When I was still at university, I started working on a place where Spring was used... they gave me a book called "Spring in Action" to read. I loved reading it and everything made much more sense after that... I highly recommend trying to get a deep understanding of something so central to an application like Spring before you start doing anything more advanced with it. You wouldn't want to drive a F1 car without first learning how to do it properly, it may be fun at first but you're likely to crash and burn.
If you want a book that does a really good job of explaining the basics and laying the foundation of Spring from the ground up, then I recommend Spring Start Here. It's the book I wish I had when I started working on Spring (Boot) projects all those years ago.
Thanks for the link!
If you aren’t familiar with dependency injection, that could prove a hurdle. Same for webflux/reactor. I would avoid using webflux until you feel more familiar with non-reactive spring. Otherwise it will feel overwhelming.
As someone who needs to understand the concepts first (instead of simply learning by doing), the guides by Marco Behler really helped. And the official documentation is great too!
Thanks for sharing this! Great content on this guy's website!
Trial by fire. We were in the infancy stages of a project and the alternative OTS options were really bad for our use case. We had a project manager that really believed in our group and pointed us to the Spring framework as one they had used in the past to solve a number of the same issues we were facing at the time. I had mainly worked in very heavy custom Java environments (no frameworks, and very few third-party dependencies) so dropping into a Framework with actual rules/guidelines was so nice and I'm currently noodling out how to rewrite some of our legacy apps in Spring because of how much it slots into our workflows.

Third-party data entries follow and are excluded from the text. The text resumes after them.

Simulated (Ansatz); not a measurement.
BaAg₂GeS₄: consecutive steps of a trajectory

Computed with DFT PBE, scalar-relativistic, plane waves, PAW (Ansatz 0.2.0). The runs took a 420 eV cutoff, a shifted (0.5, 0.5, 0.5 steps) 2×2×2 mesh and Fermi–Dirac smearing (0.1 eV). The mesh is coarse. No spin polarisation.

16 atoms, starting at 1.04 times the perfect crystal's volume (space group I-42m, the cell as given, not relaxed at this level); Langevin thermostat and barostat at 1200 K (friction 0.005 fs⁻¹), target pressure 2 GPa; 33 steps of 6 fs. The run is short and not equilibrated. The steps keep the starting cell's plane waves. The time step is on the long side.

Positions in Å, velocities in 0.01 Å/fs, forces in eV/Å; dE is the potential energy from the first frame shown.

I don't love programming books and find them very hard to follow, so I leaned heavily on Baeldung and StackOverflow for most of my questions. Like some of the other comments in this thread, I had a hard time understanding dependency injection since I had no prior experience with it, but man-oh-man is it useful.
As with any framework or language, it depends on how you like to learn things and how quickly you need to start producing code.
I like to just jump in and read docs where necessary along the way. That doesn't mean it's the best way for you.